OK, so there’s no cure for DVDs that keep freezing. Either that, or I’m the only person left who watches DVDs any more. Or possibly other people do watch them, and have no more idea than I do how to stop them from freezing.
Or maybe I just shouldn’t buy cut-price DVDs.
Moving forward... Has anyone else had the experience of returning to a town which used to be so familiar you could walk round it blindfold – and finding it had changed so much that it could have been a completely different place? This happened to the town where I spent my formative years – well, most of my childhood and adolescence anyway – and I have a strong suspicion that the same has happened to the different town where I have spent most of my adult life.
I mention it because, although it’s a little less than four and half years since I stopped being a publisher, when I look at the publishing world as it is now, I hardly recognize it.
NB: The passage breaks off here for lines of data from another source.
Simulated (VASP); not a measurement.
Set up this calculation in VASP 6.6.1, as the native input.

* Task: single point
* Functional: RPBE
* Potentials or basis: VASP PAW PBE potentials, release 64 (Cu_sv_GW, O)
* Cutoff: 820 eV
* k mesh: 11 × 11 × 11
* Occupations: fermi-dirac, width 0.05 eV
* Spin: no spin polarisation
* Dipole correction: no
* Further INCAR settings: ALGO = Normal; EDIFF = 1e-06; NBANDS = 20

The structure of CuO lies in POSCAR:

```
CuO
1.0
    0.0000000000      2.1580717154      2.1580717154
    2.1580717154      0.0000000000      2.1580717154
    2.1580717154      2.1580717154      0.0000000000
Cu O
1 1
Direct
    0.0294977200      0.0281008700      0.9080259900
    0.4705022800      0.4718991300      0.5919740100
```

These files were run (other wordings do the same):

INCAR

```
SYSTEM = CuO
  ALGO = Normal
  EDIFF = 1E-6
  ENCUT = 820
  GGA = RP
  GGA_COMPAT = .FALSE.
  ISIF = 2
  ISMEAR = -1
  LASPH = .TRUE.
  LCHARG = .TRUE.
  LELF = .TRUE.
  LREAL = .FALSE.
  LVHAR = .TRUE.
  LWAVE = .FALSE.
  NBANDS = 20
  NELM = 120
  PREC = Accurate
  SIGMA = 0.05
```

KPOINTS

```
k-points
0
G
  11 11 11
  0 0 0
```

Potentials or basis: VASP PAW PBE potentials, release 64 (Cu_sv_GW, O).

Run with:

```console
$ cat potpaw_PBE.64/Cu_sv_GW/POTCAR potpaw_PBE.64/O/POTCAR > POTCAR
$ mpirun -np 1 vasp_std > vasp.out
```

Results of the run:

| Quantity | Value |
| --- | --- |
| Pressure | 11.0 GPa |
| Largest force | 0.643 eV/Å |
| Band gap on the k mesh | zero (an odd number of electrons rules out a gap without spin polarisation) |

It changed a lot in the years I was involved, especially if you count a couple of decades trying to get a succession of not-very-good (and a couple of OK) novels published. For instance, when I started out, the slush pile was alive and well, but it was strictly against the rules to attempt to join more than one slush pile at a time. Six weeks was regarded as the acceptable response time, and most publishers seemed to manage that. Handwritten manuscripts were frowned on, so 80,000 words plus had to be laboriously typed, with a carbon copy just in case the original went missing in the mail. And when a book finally made it into print, the price you paid was the one printed on the cover, no matter where you bought it.
The mail. Oh, nostalgia.
The image of the publisher’s office, even the larger ones, in most people’s minds was of a cramped room up two flights of stairs, lined with shelves which almost collapsed under the weight of boxes filled with unread manuscripts. The publisher himself – the top guys were usually guys – wore one of those tweed jackets with leather elbow patches, and probably smoked a pipe. Everyone smoked in those days. The only one I visited way back then conformed to the image. Then, a few years ago, I visited another, and stepped into a whole different world. A fierce receptionist who insisted I wore a visitor badge; a smooth-running lift (elevator) with soft muzak; and when I finally reached the office, rows of modern pale wood desks, shiny computer screens, the only paper a proof copy of someone’s cover. There were stacks of books in the reception area, (this was a few years ago after all), but I didn’t spot a single manuscript.
Even then, when major league publishing had long since ceased to be run by people who loved books and become big business in which marketing and balance sheets were at least as important as words, it was still publishing. And four and some years ago when I decided it was time to pull out, it was still about real paper books, and commissioning editors deciding what to present to whoever made the final decision, and high street booksellers (including a generous sprinkling of independents) negotiating the best discount, and agents fighting for the best deal for the authors. Not necessarily in that order.
And now... No one wants paper manuscripts any more; if you can’t e-mail your work, forget it. Ebooks outsell hardbacks, and are making serious inroads into paperback sales. The books at the top of the bestseller lists are the ones with a marketing budget which would feed a small African country for a week (and what does that say about the world’s priorities?). Facebook, Twitter and various online gizmos I probably haven’t even heard of are essential marketing tools. And don’t get me started on A*****. This probably means that getting a novel published, which used to be top of my bucket list, isn’t going to happen for me.
Despite this, I’m not saying all the change is for the bad. I’d have to say my attitude to some of things, like the explosion of self-publishing, has adjusted to fit prevailing conditions. A few years ago I would never have dreamed of suggesting an author attempt to publish his or her own work, and not only because the ones which used to land on my own desk were never exactly the bestseller material their authors fervently believed. I’ve been proved wrong on that count so many times (though in my defence, not by any of the ones I rejected) that my view of what makes a bestseller is clearly flawed. Heck, if it wasn’t, I’d either still be running an indie publishing house or relaxing by my 20-metre pool in the Caribbean villa I bought with the proceeds of its sale.
All the same, all that used to be my world, but I don’t recognize the place any more. All I can do is keep a hold on my own tiny corner of it, and wish the rest well.